Do we need a change in Doctrine?

No change is necessary
  • India’s current doctrine, including its No First Use policy, has facilitated significant international agreements such as the Nuclear Supplier Group (NSG) waiver as part of the Indo-U.S. nuclear deal in 2008.
  • Despite Japan’s strong anti-nuclear stance, India recently secured a nuclear cooperation agreement with Japan, showcasing diplomatic agility and strategic maneuvering.
  • India’s pursuit of NSG membership as a permanent member marks a doctrinal shift, potentially complicating its relations with China, which may seek to delay India’s entry into the group.
  • The No First Use policy enhances deterrence by providing a credible assurance of nuclear retaliation in response to a nuclear first strike, thereby promoting stability in the region.
Change instance will create issues
  • The international standing gained by India through its restrained nuclear posture could be lost if there’s a shift in nuclear doctrine.
  • Such a change would necessitate significant reconfiguration of command and control mechanisms, leading to increased expenditure.
  • There might be an increase in the use of tactical nuclear weapons, mistakenly believing there won’t be a massive retaliation.
  • This could result in portraying South Asia as a nuclear hotspot, inviting foreign interference.
Change is needed 
  • Such an approach unnecessarily kept India on the back foot and on the defensive and made it axiomatic that India would have to face the consequences of a first strike before being able to respond. Moreover, it prevented India from keeping a potential adversary off balance.
  • Despite being party to formulating the no-first use policy in 2003, the time has come to re-examine it. It has been 15 years since we adopted the doctrine, a lot has changed since then
  • There is increasing evidence of Pakistan’s proclivity to use tactical nuclear weapons against India.
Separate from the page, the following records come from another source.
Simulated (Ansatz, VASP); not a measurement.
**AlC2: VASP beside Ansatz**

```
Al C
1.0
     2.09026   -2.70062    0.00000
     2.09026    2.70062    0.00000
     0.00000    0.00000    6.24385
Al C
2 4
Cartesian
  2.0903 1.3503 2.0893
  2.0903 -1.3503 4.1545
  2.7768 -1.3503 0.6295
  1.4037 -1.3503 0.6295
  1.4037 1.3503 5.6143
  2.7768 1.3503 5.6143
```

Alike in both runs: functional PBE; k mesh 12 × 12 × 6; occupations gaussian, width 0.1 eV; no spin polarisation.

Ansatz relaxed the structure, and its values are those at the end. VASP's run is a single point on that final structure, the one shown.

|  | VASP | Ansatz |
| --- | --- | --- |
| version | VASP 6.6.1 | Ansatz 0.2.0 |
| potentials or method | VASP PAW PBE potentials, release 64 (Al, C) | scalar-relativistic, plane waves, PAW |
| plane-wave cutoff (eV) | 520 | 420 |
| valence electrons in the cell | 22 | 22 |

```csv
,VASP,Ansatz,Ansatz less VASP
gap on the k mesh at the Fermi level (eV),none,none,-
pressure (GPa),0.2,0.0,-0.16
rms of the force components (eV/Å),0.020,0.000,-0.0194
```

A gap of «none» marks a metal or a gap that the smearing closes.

  • In China, there’s a debate between proponents of “minimum deterrence” and advocates for “limited deterrence“.
  • The “limited deterrence” camp supports counterforce operations and expanding nuclear war-fighting capabilities.
  • They argue for a more diverse arsenal to enhance flexibility in nuclear strategy.
  • In India, there are calls to reconsider its No First Use (NFU) policy.
  • Some suggest aligning India’s nuclear doctrine with established Nuclear Weapon States, allowing for nuclear weapon use in sub-nuclear conflicts.

Way forward

  • Periodic affirmations regarding the enhancement and modernization of India’s nuclear arsenal and systems, alongside the development of alternate command structures.
  • A commitment to ensuring that India’s nuclear arsenal will be sufficiently robust to deter all potential adversaries, with a projected scale reaching the mid triple digits.
  • Appointment of a Chief of Defence Staff to streamline military operations and enhance coordination among different branches of the armed forces.
  • Strengthening of the National Technical Research Organization (NTRO) to serve as a proficient apex technical agency, capable of promptly detecting any threats against India and facilitating swift and decisive nuclear retaliation, thereby ensuring deterrence by demonstrating the ability to inflict unacceptable damage on aggressors.

Nuclear testing

To prepare and test advanced thermonuclear weapons designs in a laboratory setting, two crucial steps must be taken. Firstly, the laser inertial confinement fusion facility at the Centre for Advanced Technology in Indore requires urgent refurbishment. Secondly, a dual-axis radiographic hydrodynamic test facility needs to be built.